Adjusting for best performance

Adjusting for best performance

Switch off Page File: If I have loaded my machine with lots of RAM and I intend to set VMware Workstation to “Fit all virtual machine memory into reserved host RAM”, then I can’t see why I can’t switch off the page file.  It’s quite useful if there is a shortage of RAM but there is a severe penalty in terms of disk access.  That said, even more important to me in this case is wastage of precious SSD storage.  With 32GB of RAM (with a possibility of 64GB), I get a default page file of exactly that size.  Why should I waste that space?  Sure, switching that off might cost me a machine or two but I won’t be compromising on speed.  Core dump is also one thing I’ll be missing out on but let’s hope I don’t get an unstable OS.  If I do, I guess I won’t be running virtual machines at the time and I can always switch paging back on.

Page File Disabled

Page File Disabled

Switch off Hibernation: Now this is a tricky one.  I prefer to do that, to save space on my SSD as the space consumed is equal to the amount of RAM installed.  However, if you have a UPS connected directly to this machine, it might complain that automatic shut down of the machine can’t happen in that state.  So, make your own decision on that.  I do have a UPS connected and don’t get many power failures and if I do get one, it’s usually a minute or so.  So, I’ve decided to take a chance and if the lab does go down some day, it’s just a lab!  I’ll bring it back.  At least, I’ll be saving precious SSD space in the meantime.  In case you want to do that, here is a good link.
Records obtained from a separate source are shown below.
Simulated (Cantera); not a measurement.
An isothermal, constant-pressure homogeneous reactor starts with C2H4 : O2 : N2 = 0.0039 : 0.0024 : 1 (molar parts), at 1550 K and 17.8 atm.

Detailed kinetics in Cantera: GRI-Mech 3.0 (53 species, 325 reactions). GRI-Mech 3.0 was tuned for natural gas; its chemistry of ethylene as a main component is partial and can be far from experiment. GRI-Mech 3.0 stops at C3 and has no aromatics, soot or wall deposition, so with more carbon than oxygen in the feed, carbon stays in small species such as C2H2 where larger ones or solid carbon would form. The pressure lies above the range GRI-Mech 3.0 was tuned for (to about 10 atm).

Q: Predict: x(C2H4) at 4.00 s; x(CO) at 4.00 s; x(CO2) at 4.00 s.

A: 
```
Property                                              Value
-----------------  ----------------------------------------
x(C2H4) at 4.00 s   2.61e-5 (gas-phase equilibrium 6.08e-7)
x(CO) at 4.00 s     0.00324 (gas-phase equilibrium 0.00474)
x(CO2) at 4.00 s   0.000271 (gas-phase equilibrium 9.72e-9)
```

Indexing: Another thing you can quite safely switch off and improve performance, is indexing.  Searching for files still works fine – it’s just slower!  For the very rare event that I might want to search for something on this machine, I guess I’ll just accept the delay.

Indexing Option Switched Off

Indexing Option Switched Off

These are the main optimizations I’ve implemented.  I guess one can keep going forever but soon it becomes a case of diminishing returns so for me, this was enough.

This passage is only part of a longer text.